Sunday, May 08, 2005

IVES 3

Live is better. I’d listened to different recordings of Ives’s 3rd Symphony dozens of times over the past 20 years or so but had never heard it live. From the first notes Saturday night at the Seattle Symphony -- chills and tingles. The beauty of the piece, and the sounds of the gorgeous instruments live in the room.

Conductor Gerard Schwarz had a decent way with the tempos and dynamics. A couple rubato “free” passages were a little stiffer than I had enjoyed on the recordings I own, but still, live is better.

This is true even though the violins frequently sounded out of tune to me, out of unison. I had thought so during the “Elegy” by Elliott Carter which opened the concert, but couldn’t trust my ears since I didn’t know the piece. But I’ve listened to the Ives 3rd many times, and the violins often sounded off. I could be wrong.

The point is -- despite prefering the performances on the recordings I own, the experience of hearing the music live -- it was a thrill.

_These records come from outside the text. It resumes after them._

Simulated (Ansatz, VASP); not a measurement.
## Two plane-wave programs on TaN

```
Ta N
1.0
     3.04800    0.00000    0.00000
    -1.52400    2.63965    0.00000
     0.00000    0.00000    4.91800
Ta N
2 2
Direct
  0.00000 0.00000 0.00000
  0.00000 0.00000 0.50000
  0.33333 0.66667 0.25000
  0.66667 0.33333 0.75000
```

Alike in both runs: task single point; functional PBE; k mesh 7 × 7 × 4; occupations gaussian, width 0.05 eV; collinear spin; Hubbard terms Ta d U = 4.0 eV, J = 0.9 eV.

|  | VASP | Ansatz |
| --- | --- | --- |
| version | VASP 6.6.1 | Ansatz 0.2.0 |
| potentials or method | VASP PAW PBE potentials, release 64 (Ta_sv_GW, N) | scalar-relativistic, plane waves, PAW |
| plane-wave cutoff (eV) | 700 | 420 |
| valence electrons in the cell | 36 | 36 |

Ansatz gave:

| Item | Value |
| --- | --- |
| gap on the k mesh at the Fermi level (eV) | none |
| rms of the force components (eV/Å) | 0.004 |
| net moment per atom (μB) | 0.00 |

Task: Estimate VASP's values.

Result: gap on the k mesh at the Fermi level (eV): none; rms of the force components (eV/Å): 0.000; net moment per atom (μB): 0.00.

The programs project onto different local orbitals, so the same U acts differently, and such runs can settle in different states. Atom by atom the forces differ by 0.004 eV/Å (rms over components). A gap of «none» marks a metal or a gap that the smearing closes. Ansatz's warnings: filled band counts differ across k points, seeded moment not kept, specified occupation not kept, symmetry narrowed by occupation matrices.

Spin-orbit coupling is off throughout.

The show’s other highlight was the recital of 4 Ives songs by marvellous tenor Thomas Harper, accompanied by pianist Michelle Chang. Two of the four songs -- “Rough Wind,” a setting a Shelley poem, and “At the River,” an adaptation of a hymn -- blew a hole in my mind and instantly filled it with their beauty. Harper’s mastery of diction and the subtle nuances and details of music-as-it-happens-in-time was equally commanding in the other 2 songs, but the songs themselves didn’t do me as much. But it was a wonder just to hear such an artist sing.

I wrote last night that the concert’s first half didn’t rise above “pretty” for me, and I called Roger Sessions’s serialist pieces for solo cello “corny.” I’m not sure what I meant by corny, or why I said it. Maybe it’s the gulf between the serialists’ self-regard as “the modern” and “the up-to-date,” and the actual nice sounds of the lovely cello timbre and the conservative relationship to pitch. Soloist Walter Gray worked hard and played beautifully. My irritated shrug is at the ideology, not the actual sounds. Sessions wrote the piece in 1966. The music that Partch, Cage, Cecil Taylor, Ornette Coleman, Albert Ayler, and John Coltrane had made by that time is what makes serialism, or at least this piece, seem mannered in both senses -- over-filigreed, and polite.